George Worth Yancey

Taken from "Churches of Christ" by John T Brown, 1904 page 437

The subject of this sketch was the youngest child of Thomas and Zelicha Yancey and was born in New Liberty, Owen Co., Kentucky 3 March 1847.

His father was a Virginian, being a cousin of Wm. L. Yancey of Confederate fame. His mother was first cousin of the Morton brothers who were pioneer preachers of the Restoration. From both father and mother he inherited a fine physique and a strong mind.

When two years of age his father died, leaving the mother and five children. She journeyed to Missouri and here on the prairies of this new country Worth Yancey spent his boyhood days. He left his home at the early age of thirteen to make his own way. At sixteen he entered the office of the Palmyra Spectator and learned the art of printing.

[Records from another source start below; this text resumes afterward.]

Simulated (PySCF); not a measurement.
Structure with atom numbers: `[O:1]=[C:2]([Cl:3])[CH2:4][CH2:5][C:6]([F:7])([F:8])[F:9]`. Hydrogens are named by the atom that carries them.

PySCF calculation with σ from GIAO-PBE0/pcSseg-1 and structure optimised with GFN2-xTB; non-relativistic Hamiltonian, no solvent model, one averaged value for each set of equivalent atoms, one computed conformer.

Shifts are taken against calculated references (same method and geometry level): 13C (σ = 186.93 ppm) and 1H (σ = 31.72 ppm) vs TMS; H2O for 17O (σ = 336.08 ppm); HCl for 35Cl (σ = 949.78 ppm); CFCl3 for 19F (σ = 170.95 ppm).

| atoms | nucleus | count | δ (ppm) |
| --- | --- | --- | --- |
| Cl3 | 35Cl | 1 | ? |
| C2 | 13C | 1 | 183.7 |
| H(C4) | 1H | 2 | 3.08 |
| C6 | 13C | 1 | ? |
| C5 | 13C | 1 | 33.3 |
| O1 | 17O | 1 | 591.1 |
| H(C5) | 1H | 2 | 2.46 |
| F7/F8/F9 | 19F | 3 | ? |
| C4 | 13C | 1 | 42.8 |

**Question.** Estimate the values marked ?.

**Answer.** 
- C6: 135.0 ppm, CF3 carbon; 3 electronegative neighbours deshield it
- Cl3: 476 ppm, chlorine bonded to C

About this time he united with the church [Church of Christ] and soon afterwards decided to become a preacher of the Gospel. To this end he spent every energy, reading and studying every spare moment. He became a proficient typesetter, earning good wages which he laid by for his college course. At the age of 19 he entered Kentucky University. He graduated from both the college of the Bible and the University with honors - beloved by faculty and student body.

During nearly all of his college course he preached regularly every Sunday. His vacations were spent in protracted meetings in Kentucky and Missouri. After graduating he was called to Carlisle, then to Floyd and Chestnut Street Church Louisville, (now Brodway), laboring with this church for six years, then the Campbell church four years, Cynthian church five years, where his health failed.

His last sermon was preached 30 Sep 1894. On 7 Sept 1896 at Williamstown, Ky his bouyant spirit with "glimpse of the farther shore" was released from its tenant of clay. On 9 June 1871 he was united in marriage to Sarah Kendall Hogan of Williamstown, Ky, who with two sons, of Worth and Hogan, and a little daughter Lela survive him. Graham the eldest son preceded his father to the homeland.


Information from the University of Kentucky (below)


Hogan Yancey, W.B. Allison and Worth Yancey pose as part of a relay team competing in Louisville, KY. (Hogan Yancey went on to become mayor of Lexington.) (Photo Credit 1)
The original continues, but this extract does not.